Bindi To The Rescue
New Lisbon Farm Dog Best In U.S.
By JIM KEVLIN • Special to www.AllOTSEGO.com
Last spring, Sonya M. Galley, working in a pen on the family farm on Route 51 south of Garrattsville, felt a gentle nudge on her back.
It was anything but.
Turning around, she was confronted by a heifer, who then nudged her back into a sitting position “I was trapped,” said Sonya, who milks 60 Holsteins with her parents, Dave and Cassie, on Silver Spoon Farm. “I knew if I moved, I was going to be in trouble.”
The general public thinks of cows as placid, but they can be unpredictable.
“She may have been wanting to play with me,” said the 30-something, fourth-generation dairy person. “But she was much bigger than I was.”
Bindi to the rescue, a rescue that won her national laurels: Sunday, Jan. 11, at the U.S. Farm Bureau annual convention, the Otsego County native was Farm Dog of the Year.
“Git around,” said Galley, and the 3-year-old Australian sheep dog did what’s she’s trained to do.
She leaped into the pen and, barking and dashing, had soon moved the cows, including the balky heifer, to the other side of the enclosure.
Her grateful owner pulled herself to her feet, safe.
So when the Farm Bureau was promoting applications to its Farm Dog competition, Sonya was on it.
Last September, she got word: Out of 90 nominations, Bindi had won, only the fourth winner of a prize created in 2018. “I had to keep it secret” until last week’s announcement, Galley said.
The contest is co-sponsored by Nestle Purina PetCare, which donated $5,000 in prize money for Bindi and four runners-up, plus a trophy plate and a year’s supply of dog food.
Purina Vice President of Sustainability Jack Scott said the company is proud to help farmers “steward their land” with the help “of their amazing dogs, who help enrich lives on and off the farm.”
Sonya helped mom Ziva, 9, whelp Bindi, so the two have been together from the beginning. The Aussie is helped with her farming duties by her mom, her younger sister Reese, 2, and her uncle Toby, 10.
The Australian sheep dog breed was actually developed in the American West, and the animals can’t stay still. “The dogs pretty much do what they’re bred to do,” said Glassey.
In addition to moving cows around pens – a Holstein heifer can weigh 800 pounds, so it’s no easy job – Bindi and Reese can help hurry the herd across the road to pasture during the summer, and can cut individual cows out of the herd, as necessary.
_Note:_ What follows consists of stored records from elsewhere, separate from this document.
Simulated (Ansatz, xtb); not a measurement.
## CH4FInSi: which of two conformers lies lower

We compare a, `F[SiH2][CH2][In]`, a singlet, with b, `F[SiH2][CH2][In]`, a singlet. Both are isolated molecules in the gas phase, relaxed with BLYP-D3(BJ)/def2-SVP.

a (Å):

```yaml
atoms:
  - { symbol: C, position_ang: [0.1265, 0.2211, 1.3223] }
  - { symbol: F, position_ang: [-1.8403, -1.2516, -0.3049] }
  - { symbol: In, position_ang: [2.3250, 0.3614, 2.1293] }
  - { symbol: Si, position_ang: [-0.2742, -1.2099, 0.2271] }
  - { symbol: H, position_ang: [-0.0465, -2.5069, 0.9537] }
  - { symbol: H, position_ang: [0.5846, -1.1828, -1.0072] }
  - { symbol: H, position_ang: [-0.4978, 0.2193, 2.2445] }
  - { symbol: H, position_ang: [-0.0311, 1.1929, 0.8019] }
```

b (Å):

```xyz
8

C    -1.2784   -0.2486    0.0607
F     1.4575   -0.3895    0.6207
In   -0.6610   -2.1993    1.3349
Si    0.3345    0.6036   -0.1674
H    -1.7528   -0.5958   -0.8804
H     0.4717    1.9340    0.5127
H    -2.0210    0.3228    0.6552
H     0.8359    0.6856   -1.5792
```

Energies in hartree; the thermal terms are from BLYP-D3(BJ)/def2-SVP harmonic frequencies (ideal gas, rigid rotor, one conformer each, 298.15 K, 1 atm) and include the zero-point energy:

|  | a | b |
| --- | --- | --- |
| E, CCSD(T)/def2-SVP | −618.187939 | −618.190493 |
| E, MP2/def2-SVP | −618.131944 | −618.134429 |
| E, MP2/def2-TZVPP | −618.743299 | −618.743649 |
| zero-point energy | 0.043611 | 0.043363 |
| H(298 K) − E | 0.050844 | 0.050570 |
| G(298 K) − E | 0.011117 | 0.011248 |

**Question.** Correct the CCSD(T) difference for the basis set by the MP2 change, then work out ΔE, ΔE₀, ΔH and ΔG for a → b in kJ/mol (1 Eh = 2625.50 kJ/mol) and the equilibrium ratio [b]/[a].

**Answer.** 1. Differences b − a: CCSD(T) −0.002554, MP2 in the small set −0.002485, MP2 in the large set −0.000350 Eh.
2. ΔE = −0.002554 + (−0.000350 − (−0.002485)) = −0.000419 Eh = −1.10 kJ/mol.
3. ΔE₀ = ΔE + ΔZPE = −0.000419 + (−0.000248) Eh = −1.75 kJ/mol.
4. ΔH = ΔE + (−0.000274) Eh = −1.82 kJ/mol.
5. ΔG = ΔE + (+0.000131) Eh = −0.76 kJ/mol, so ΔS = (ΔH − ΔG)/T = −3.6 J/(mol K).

The Galley family has been in the Town of New Lisbon since 1972, when dad Dave moved up from Trout Creek, Delaware County. Sonya graduated from Morris Central, then from Morrisville
Ag & Tech, then received her four-year degree from Virginia.
From the start, “I always knew I’d do something around farming,” she said.
On learning of Bindi’s prize, the Galleys were looking forward to the Farm Bureau’s annual January convention: It was planned in San Diego.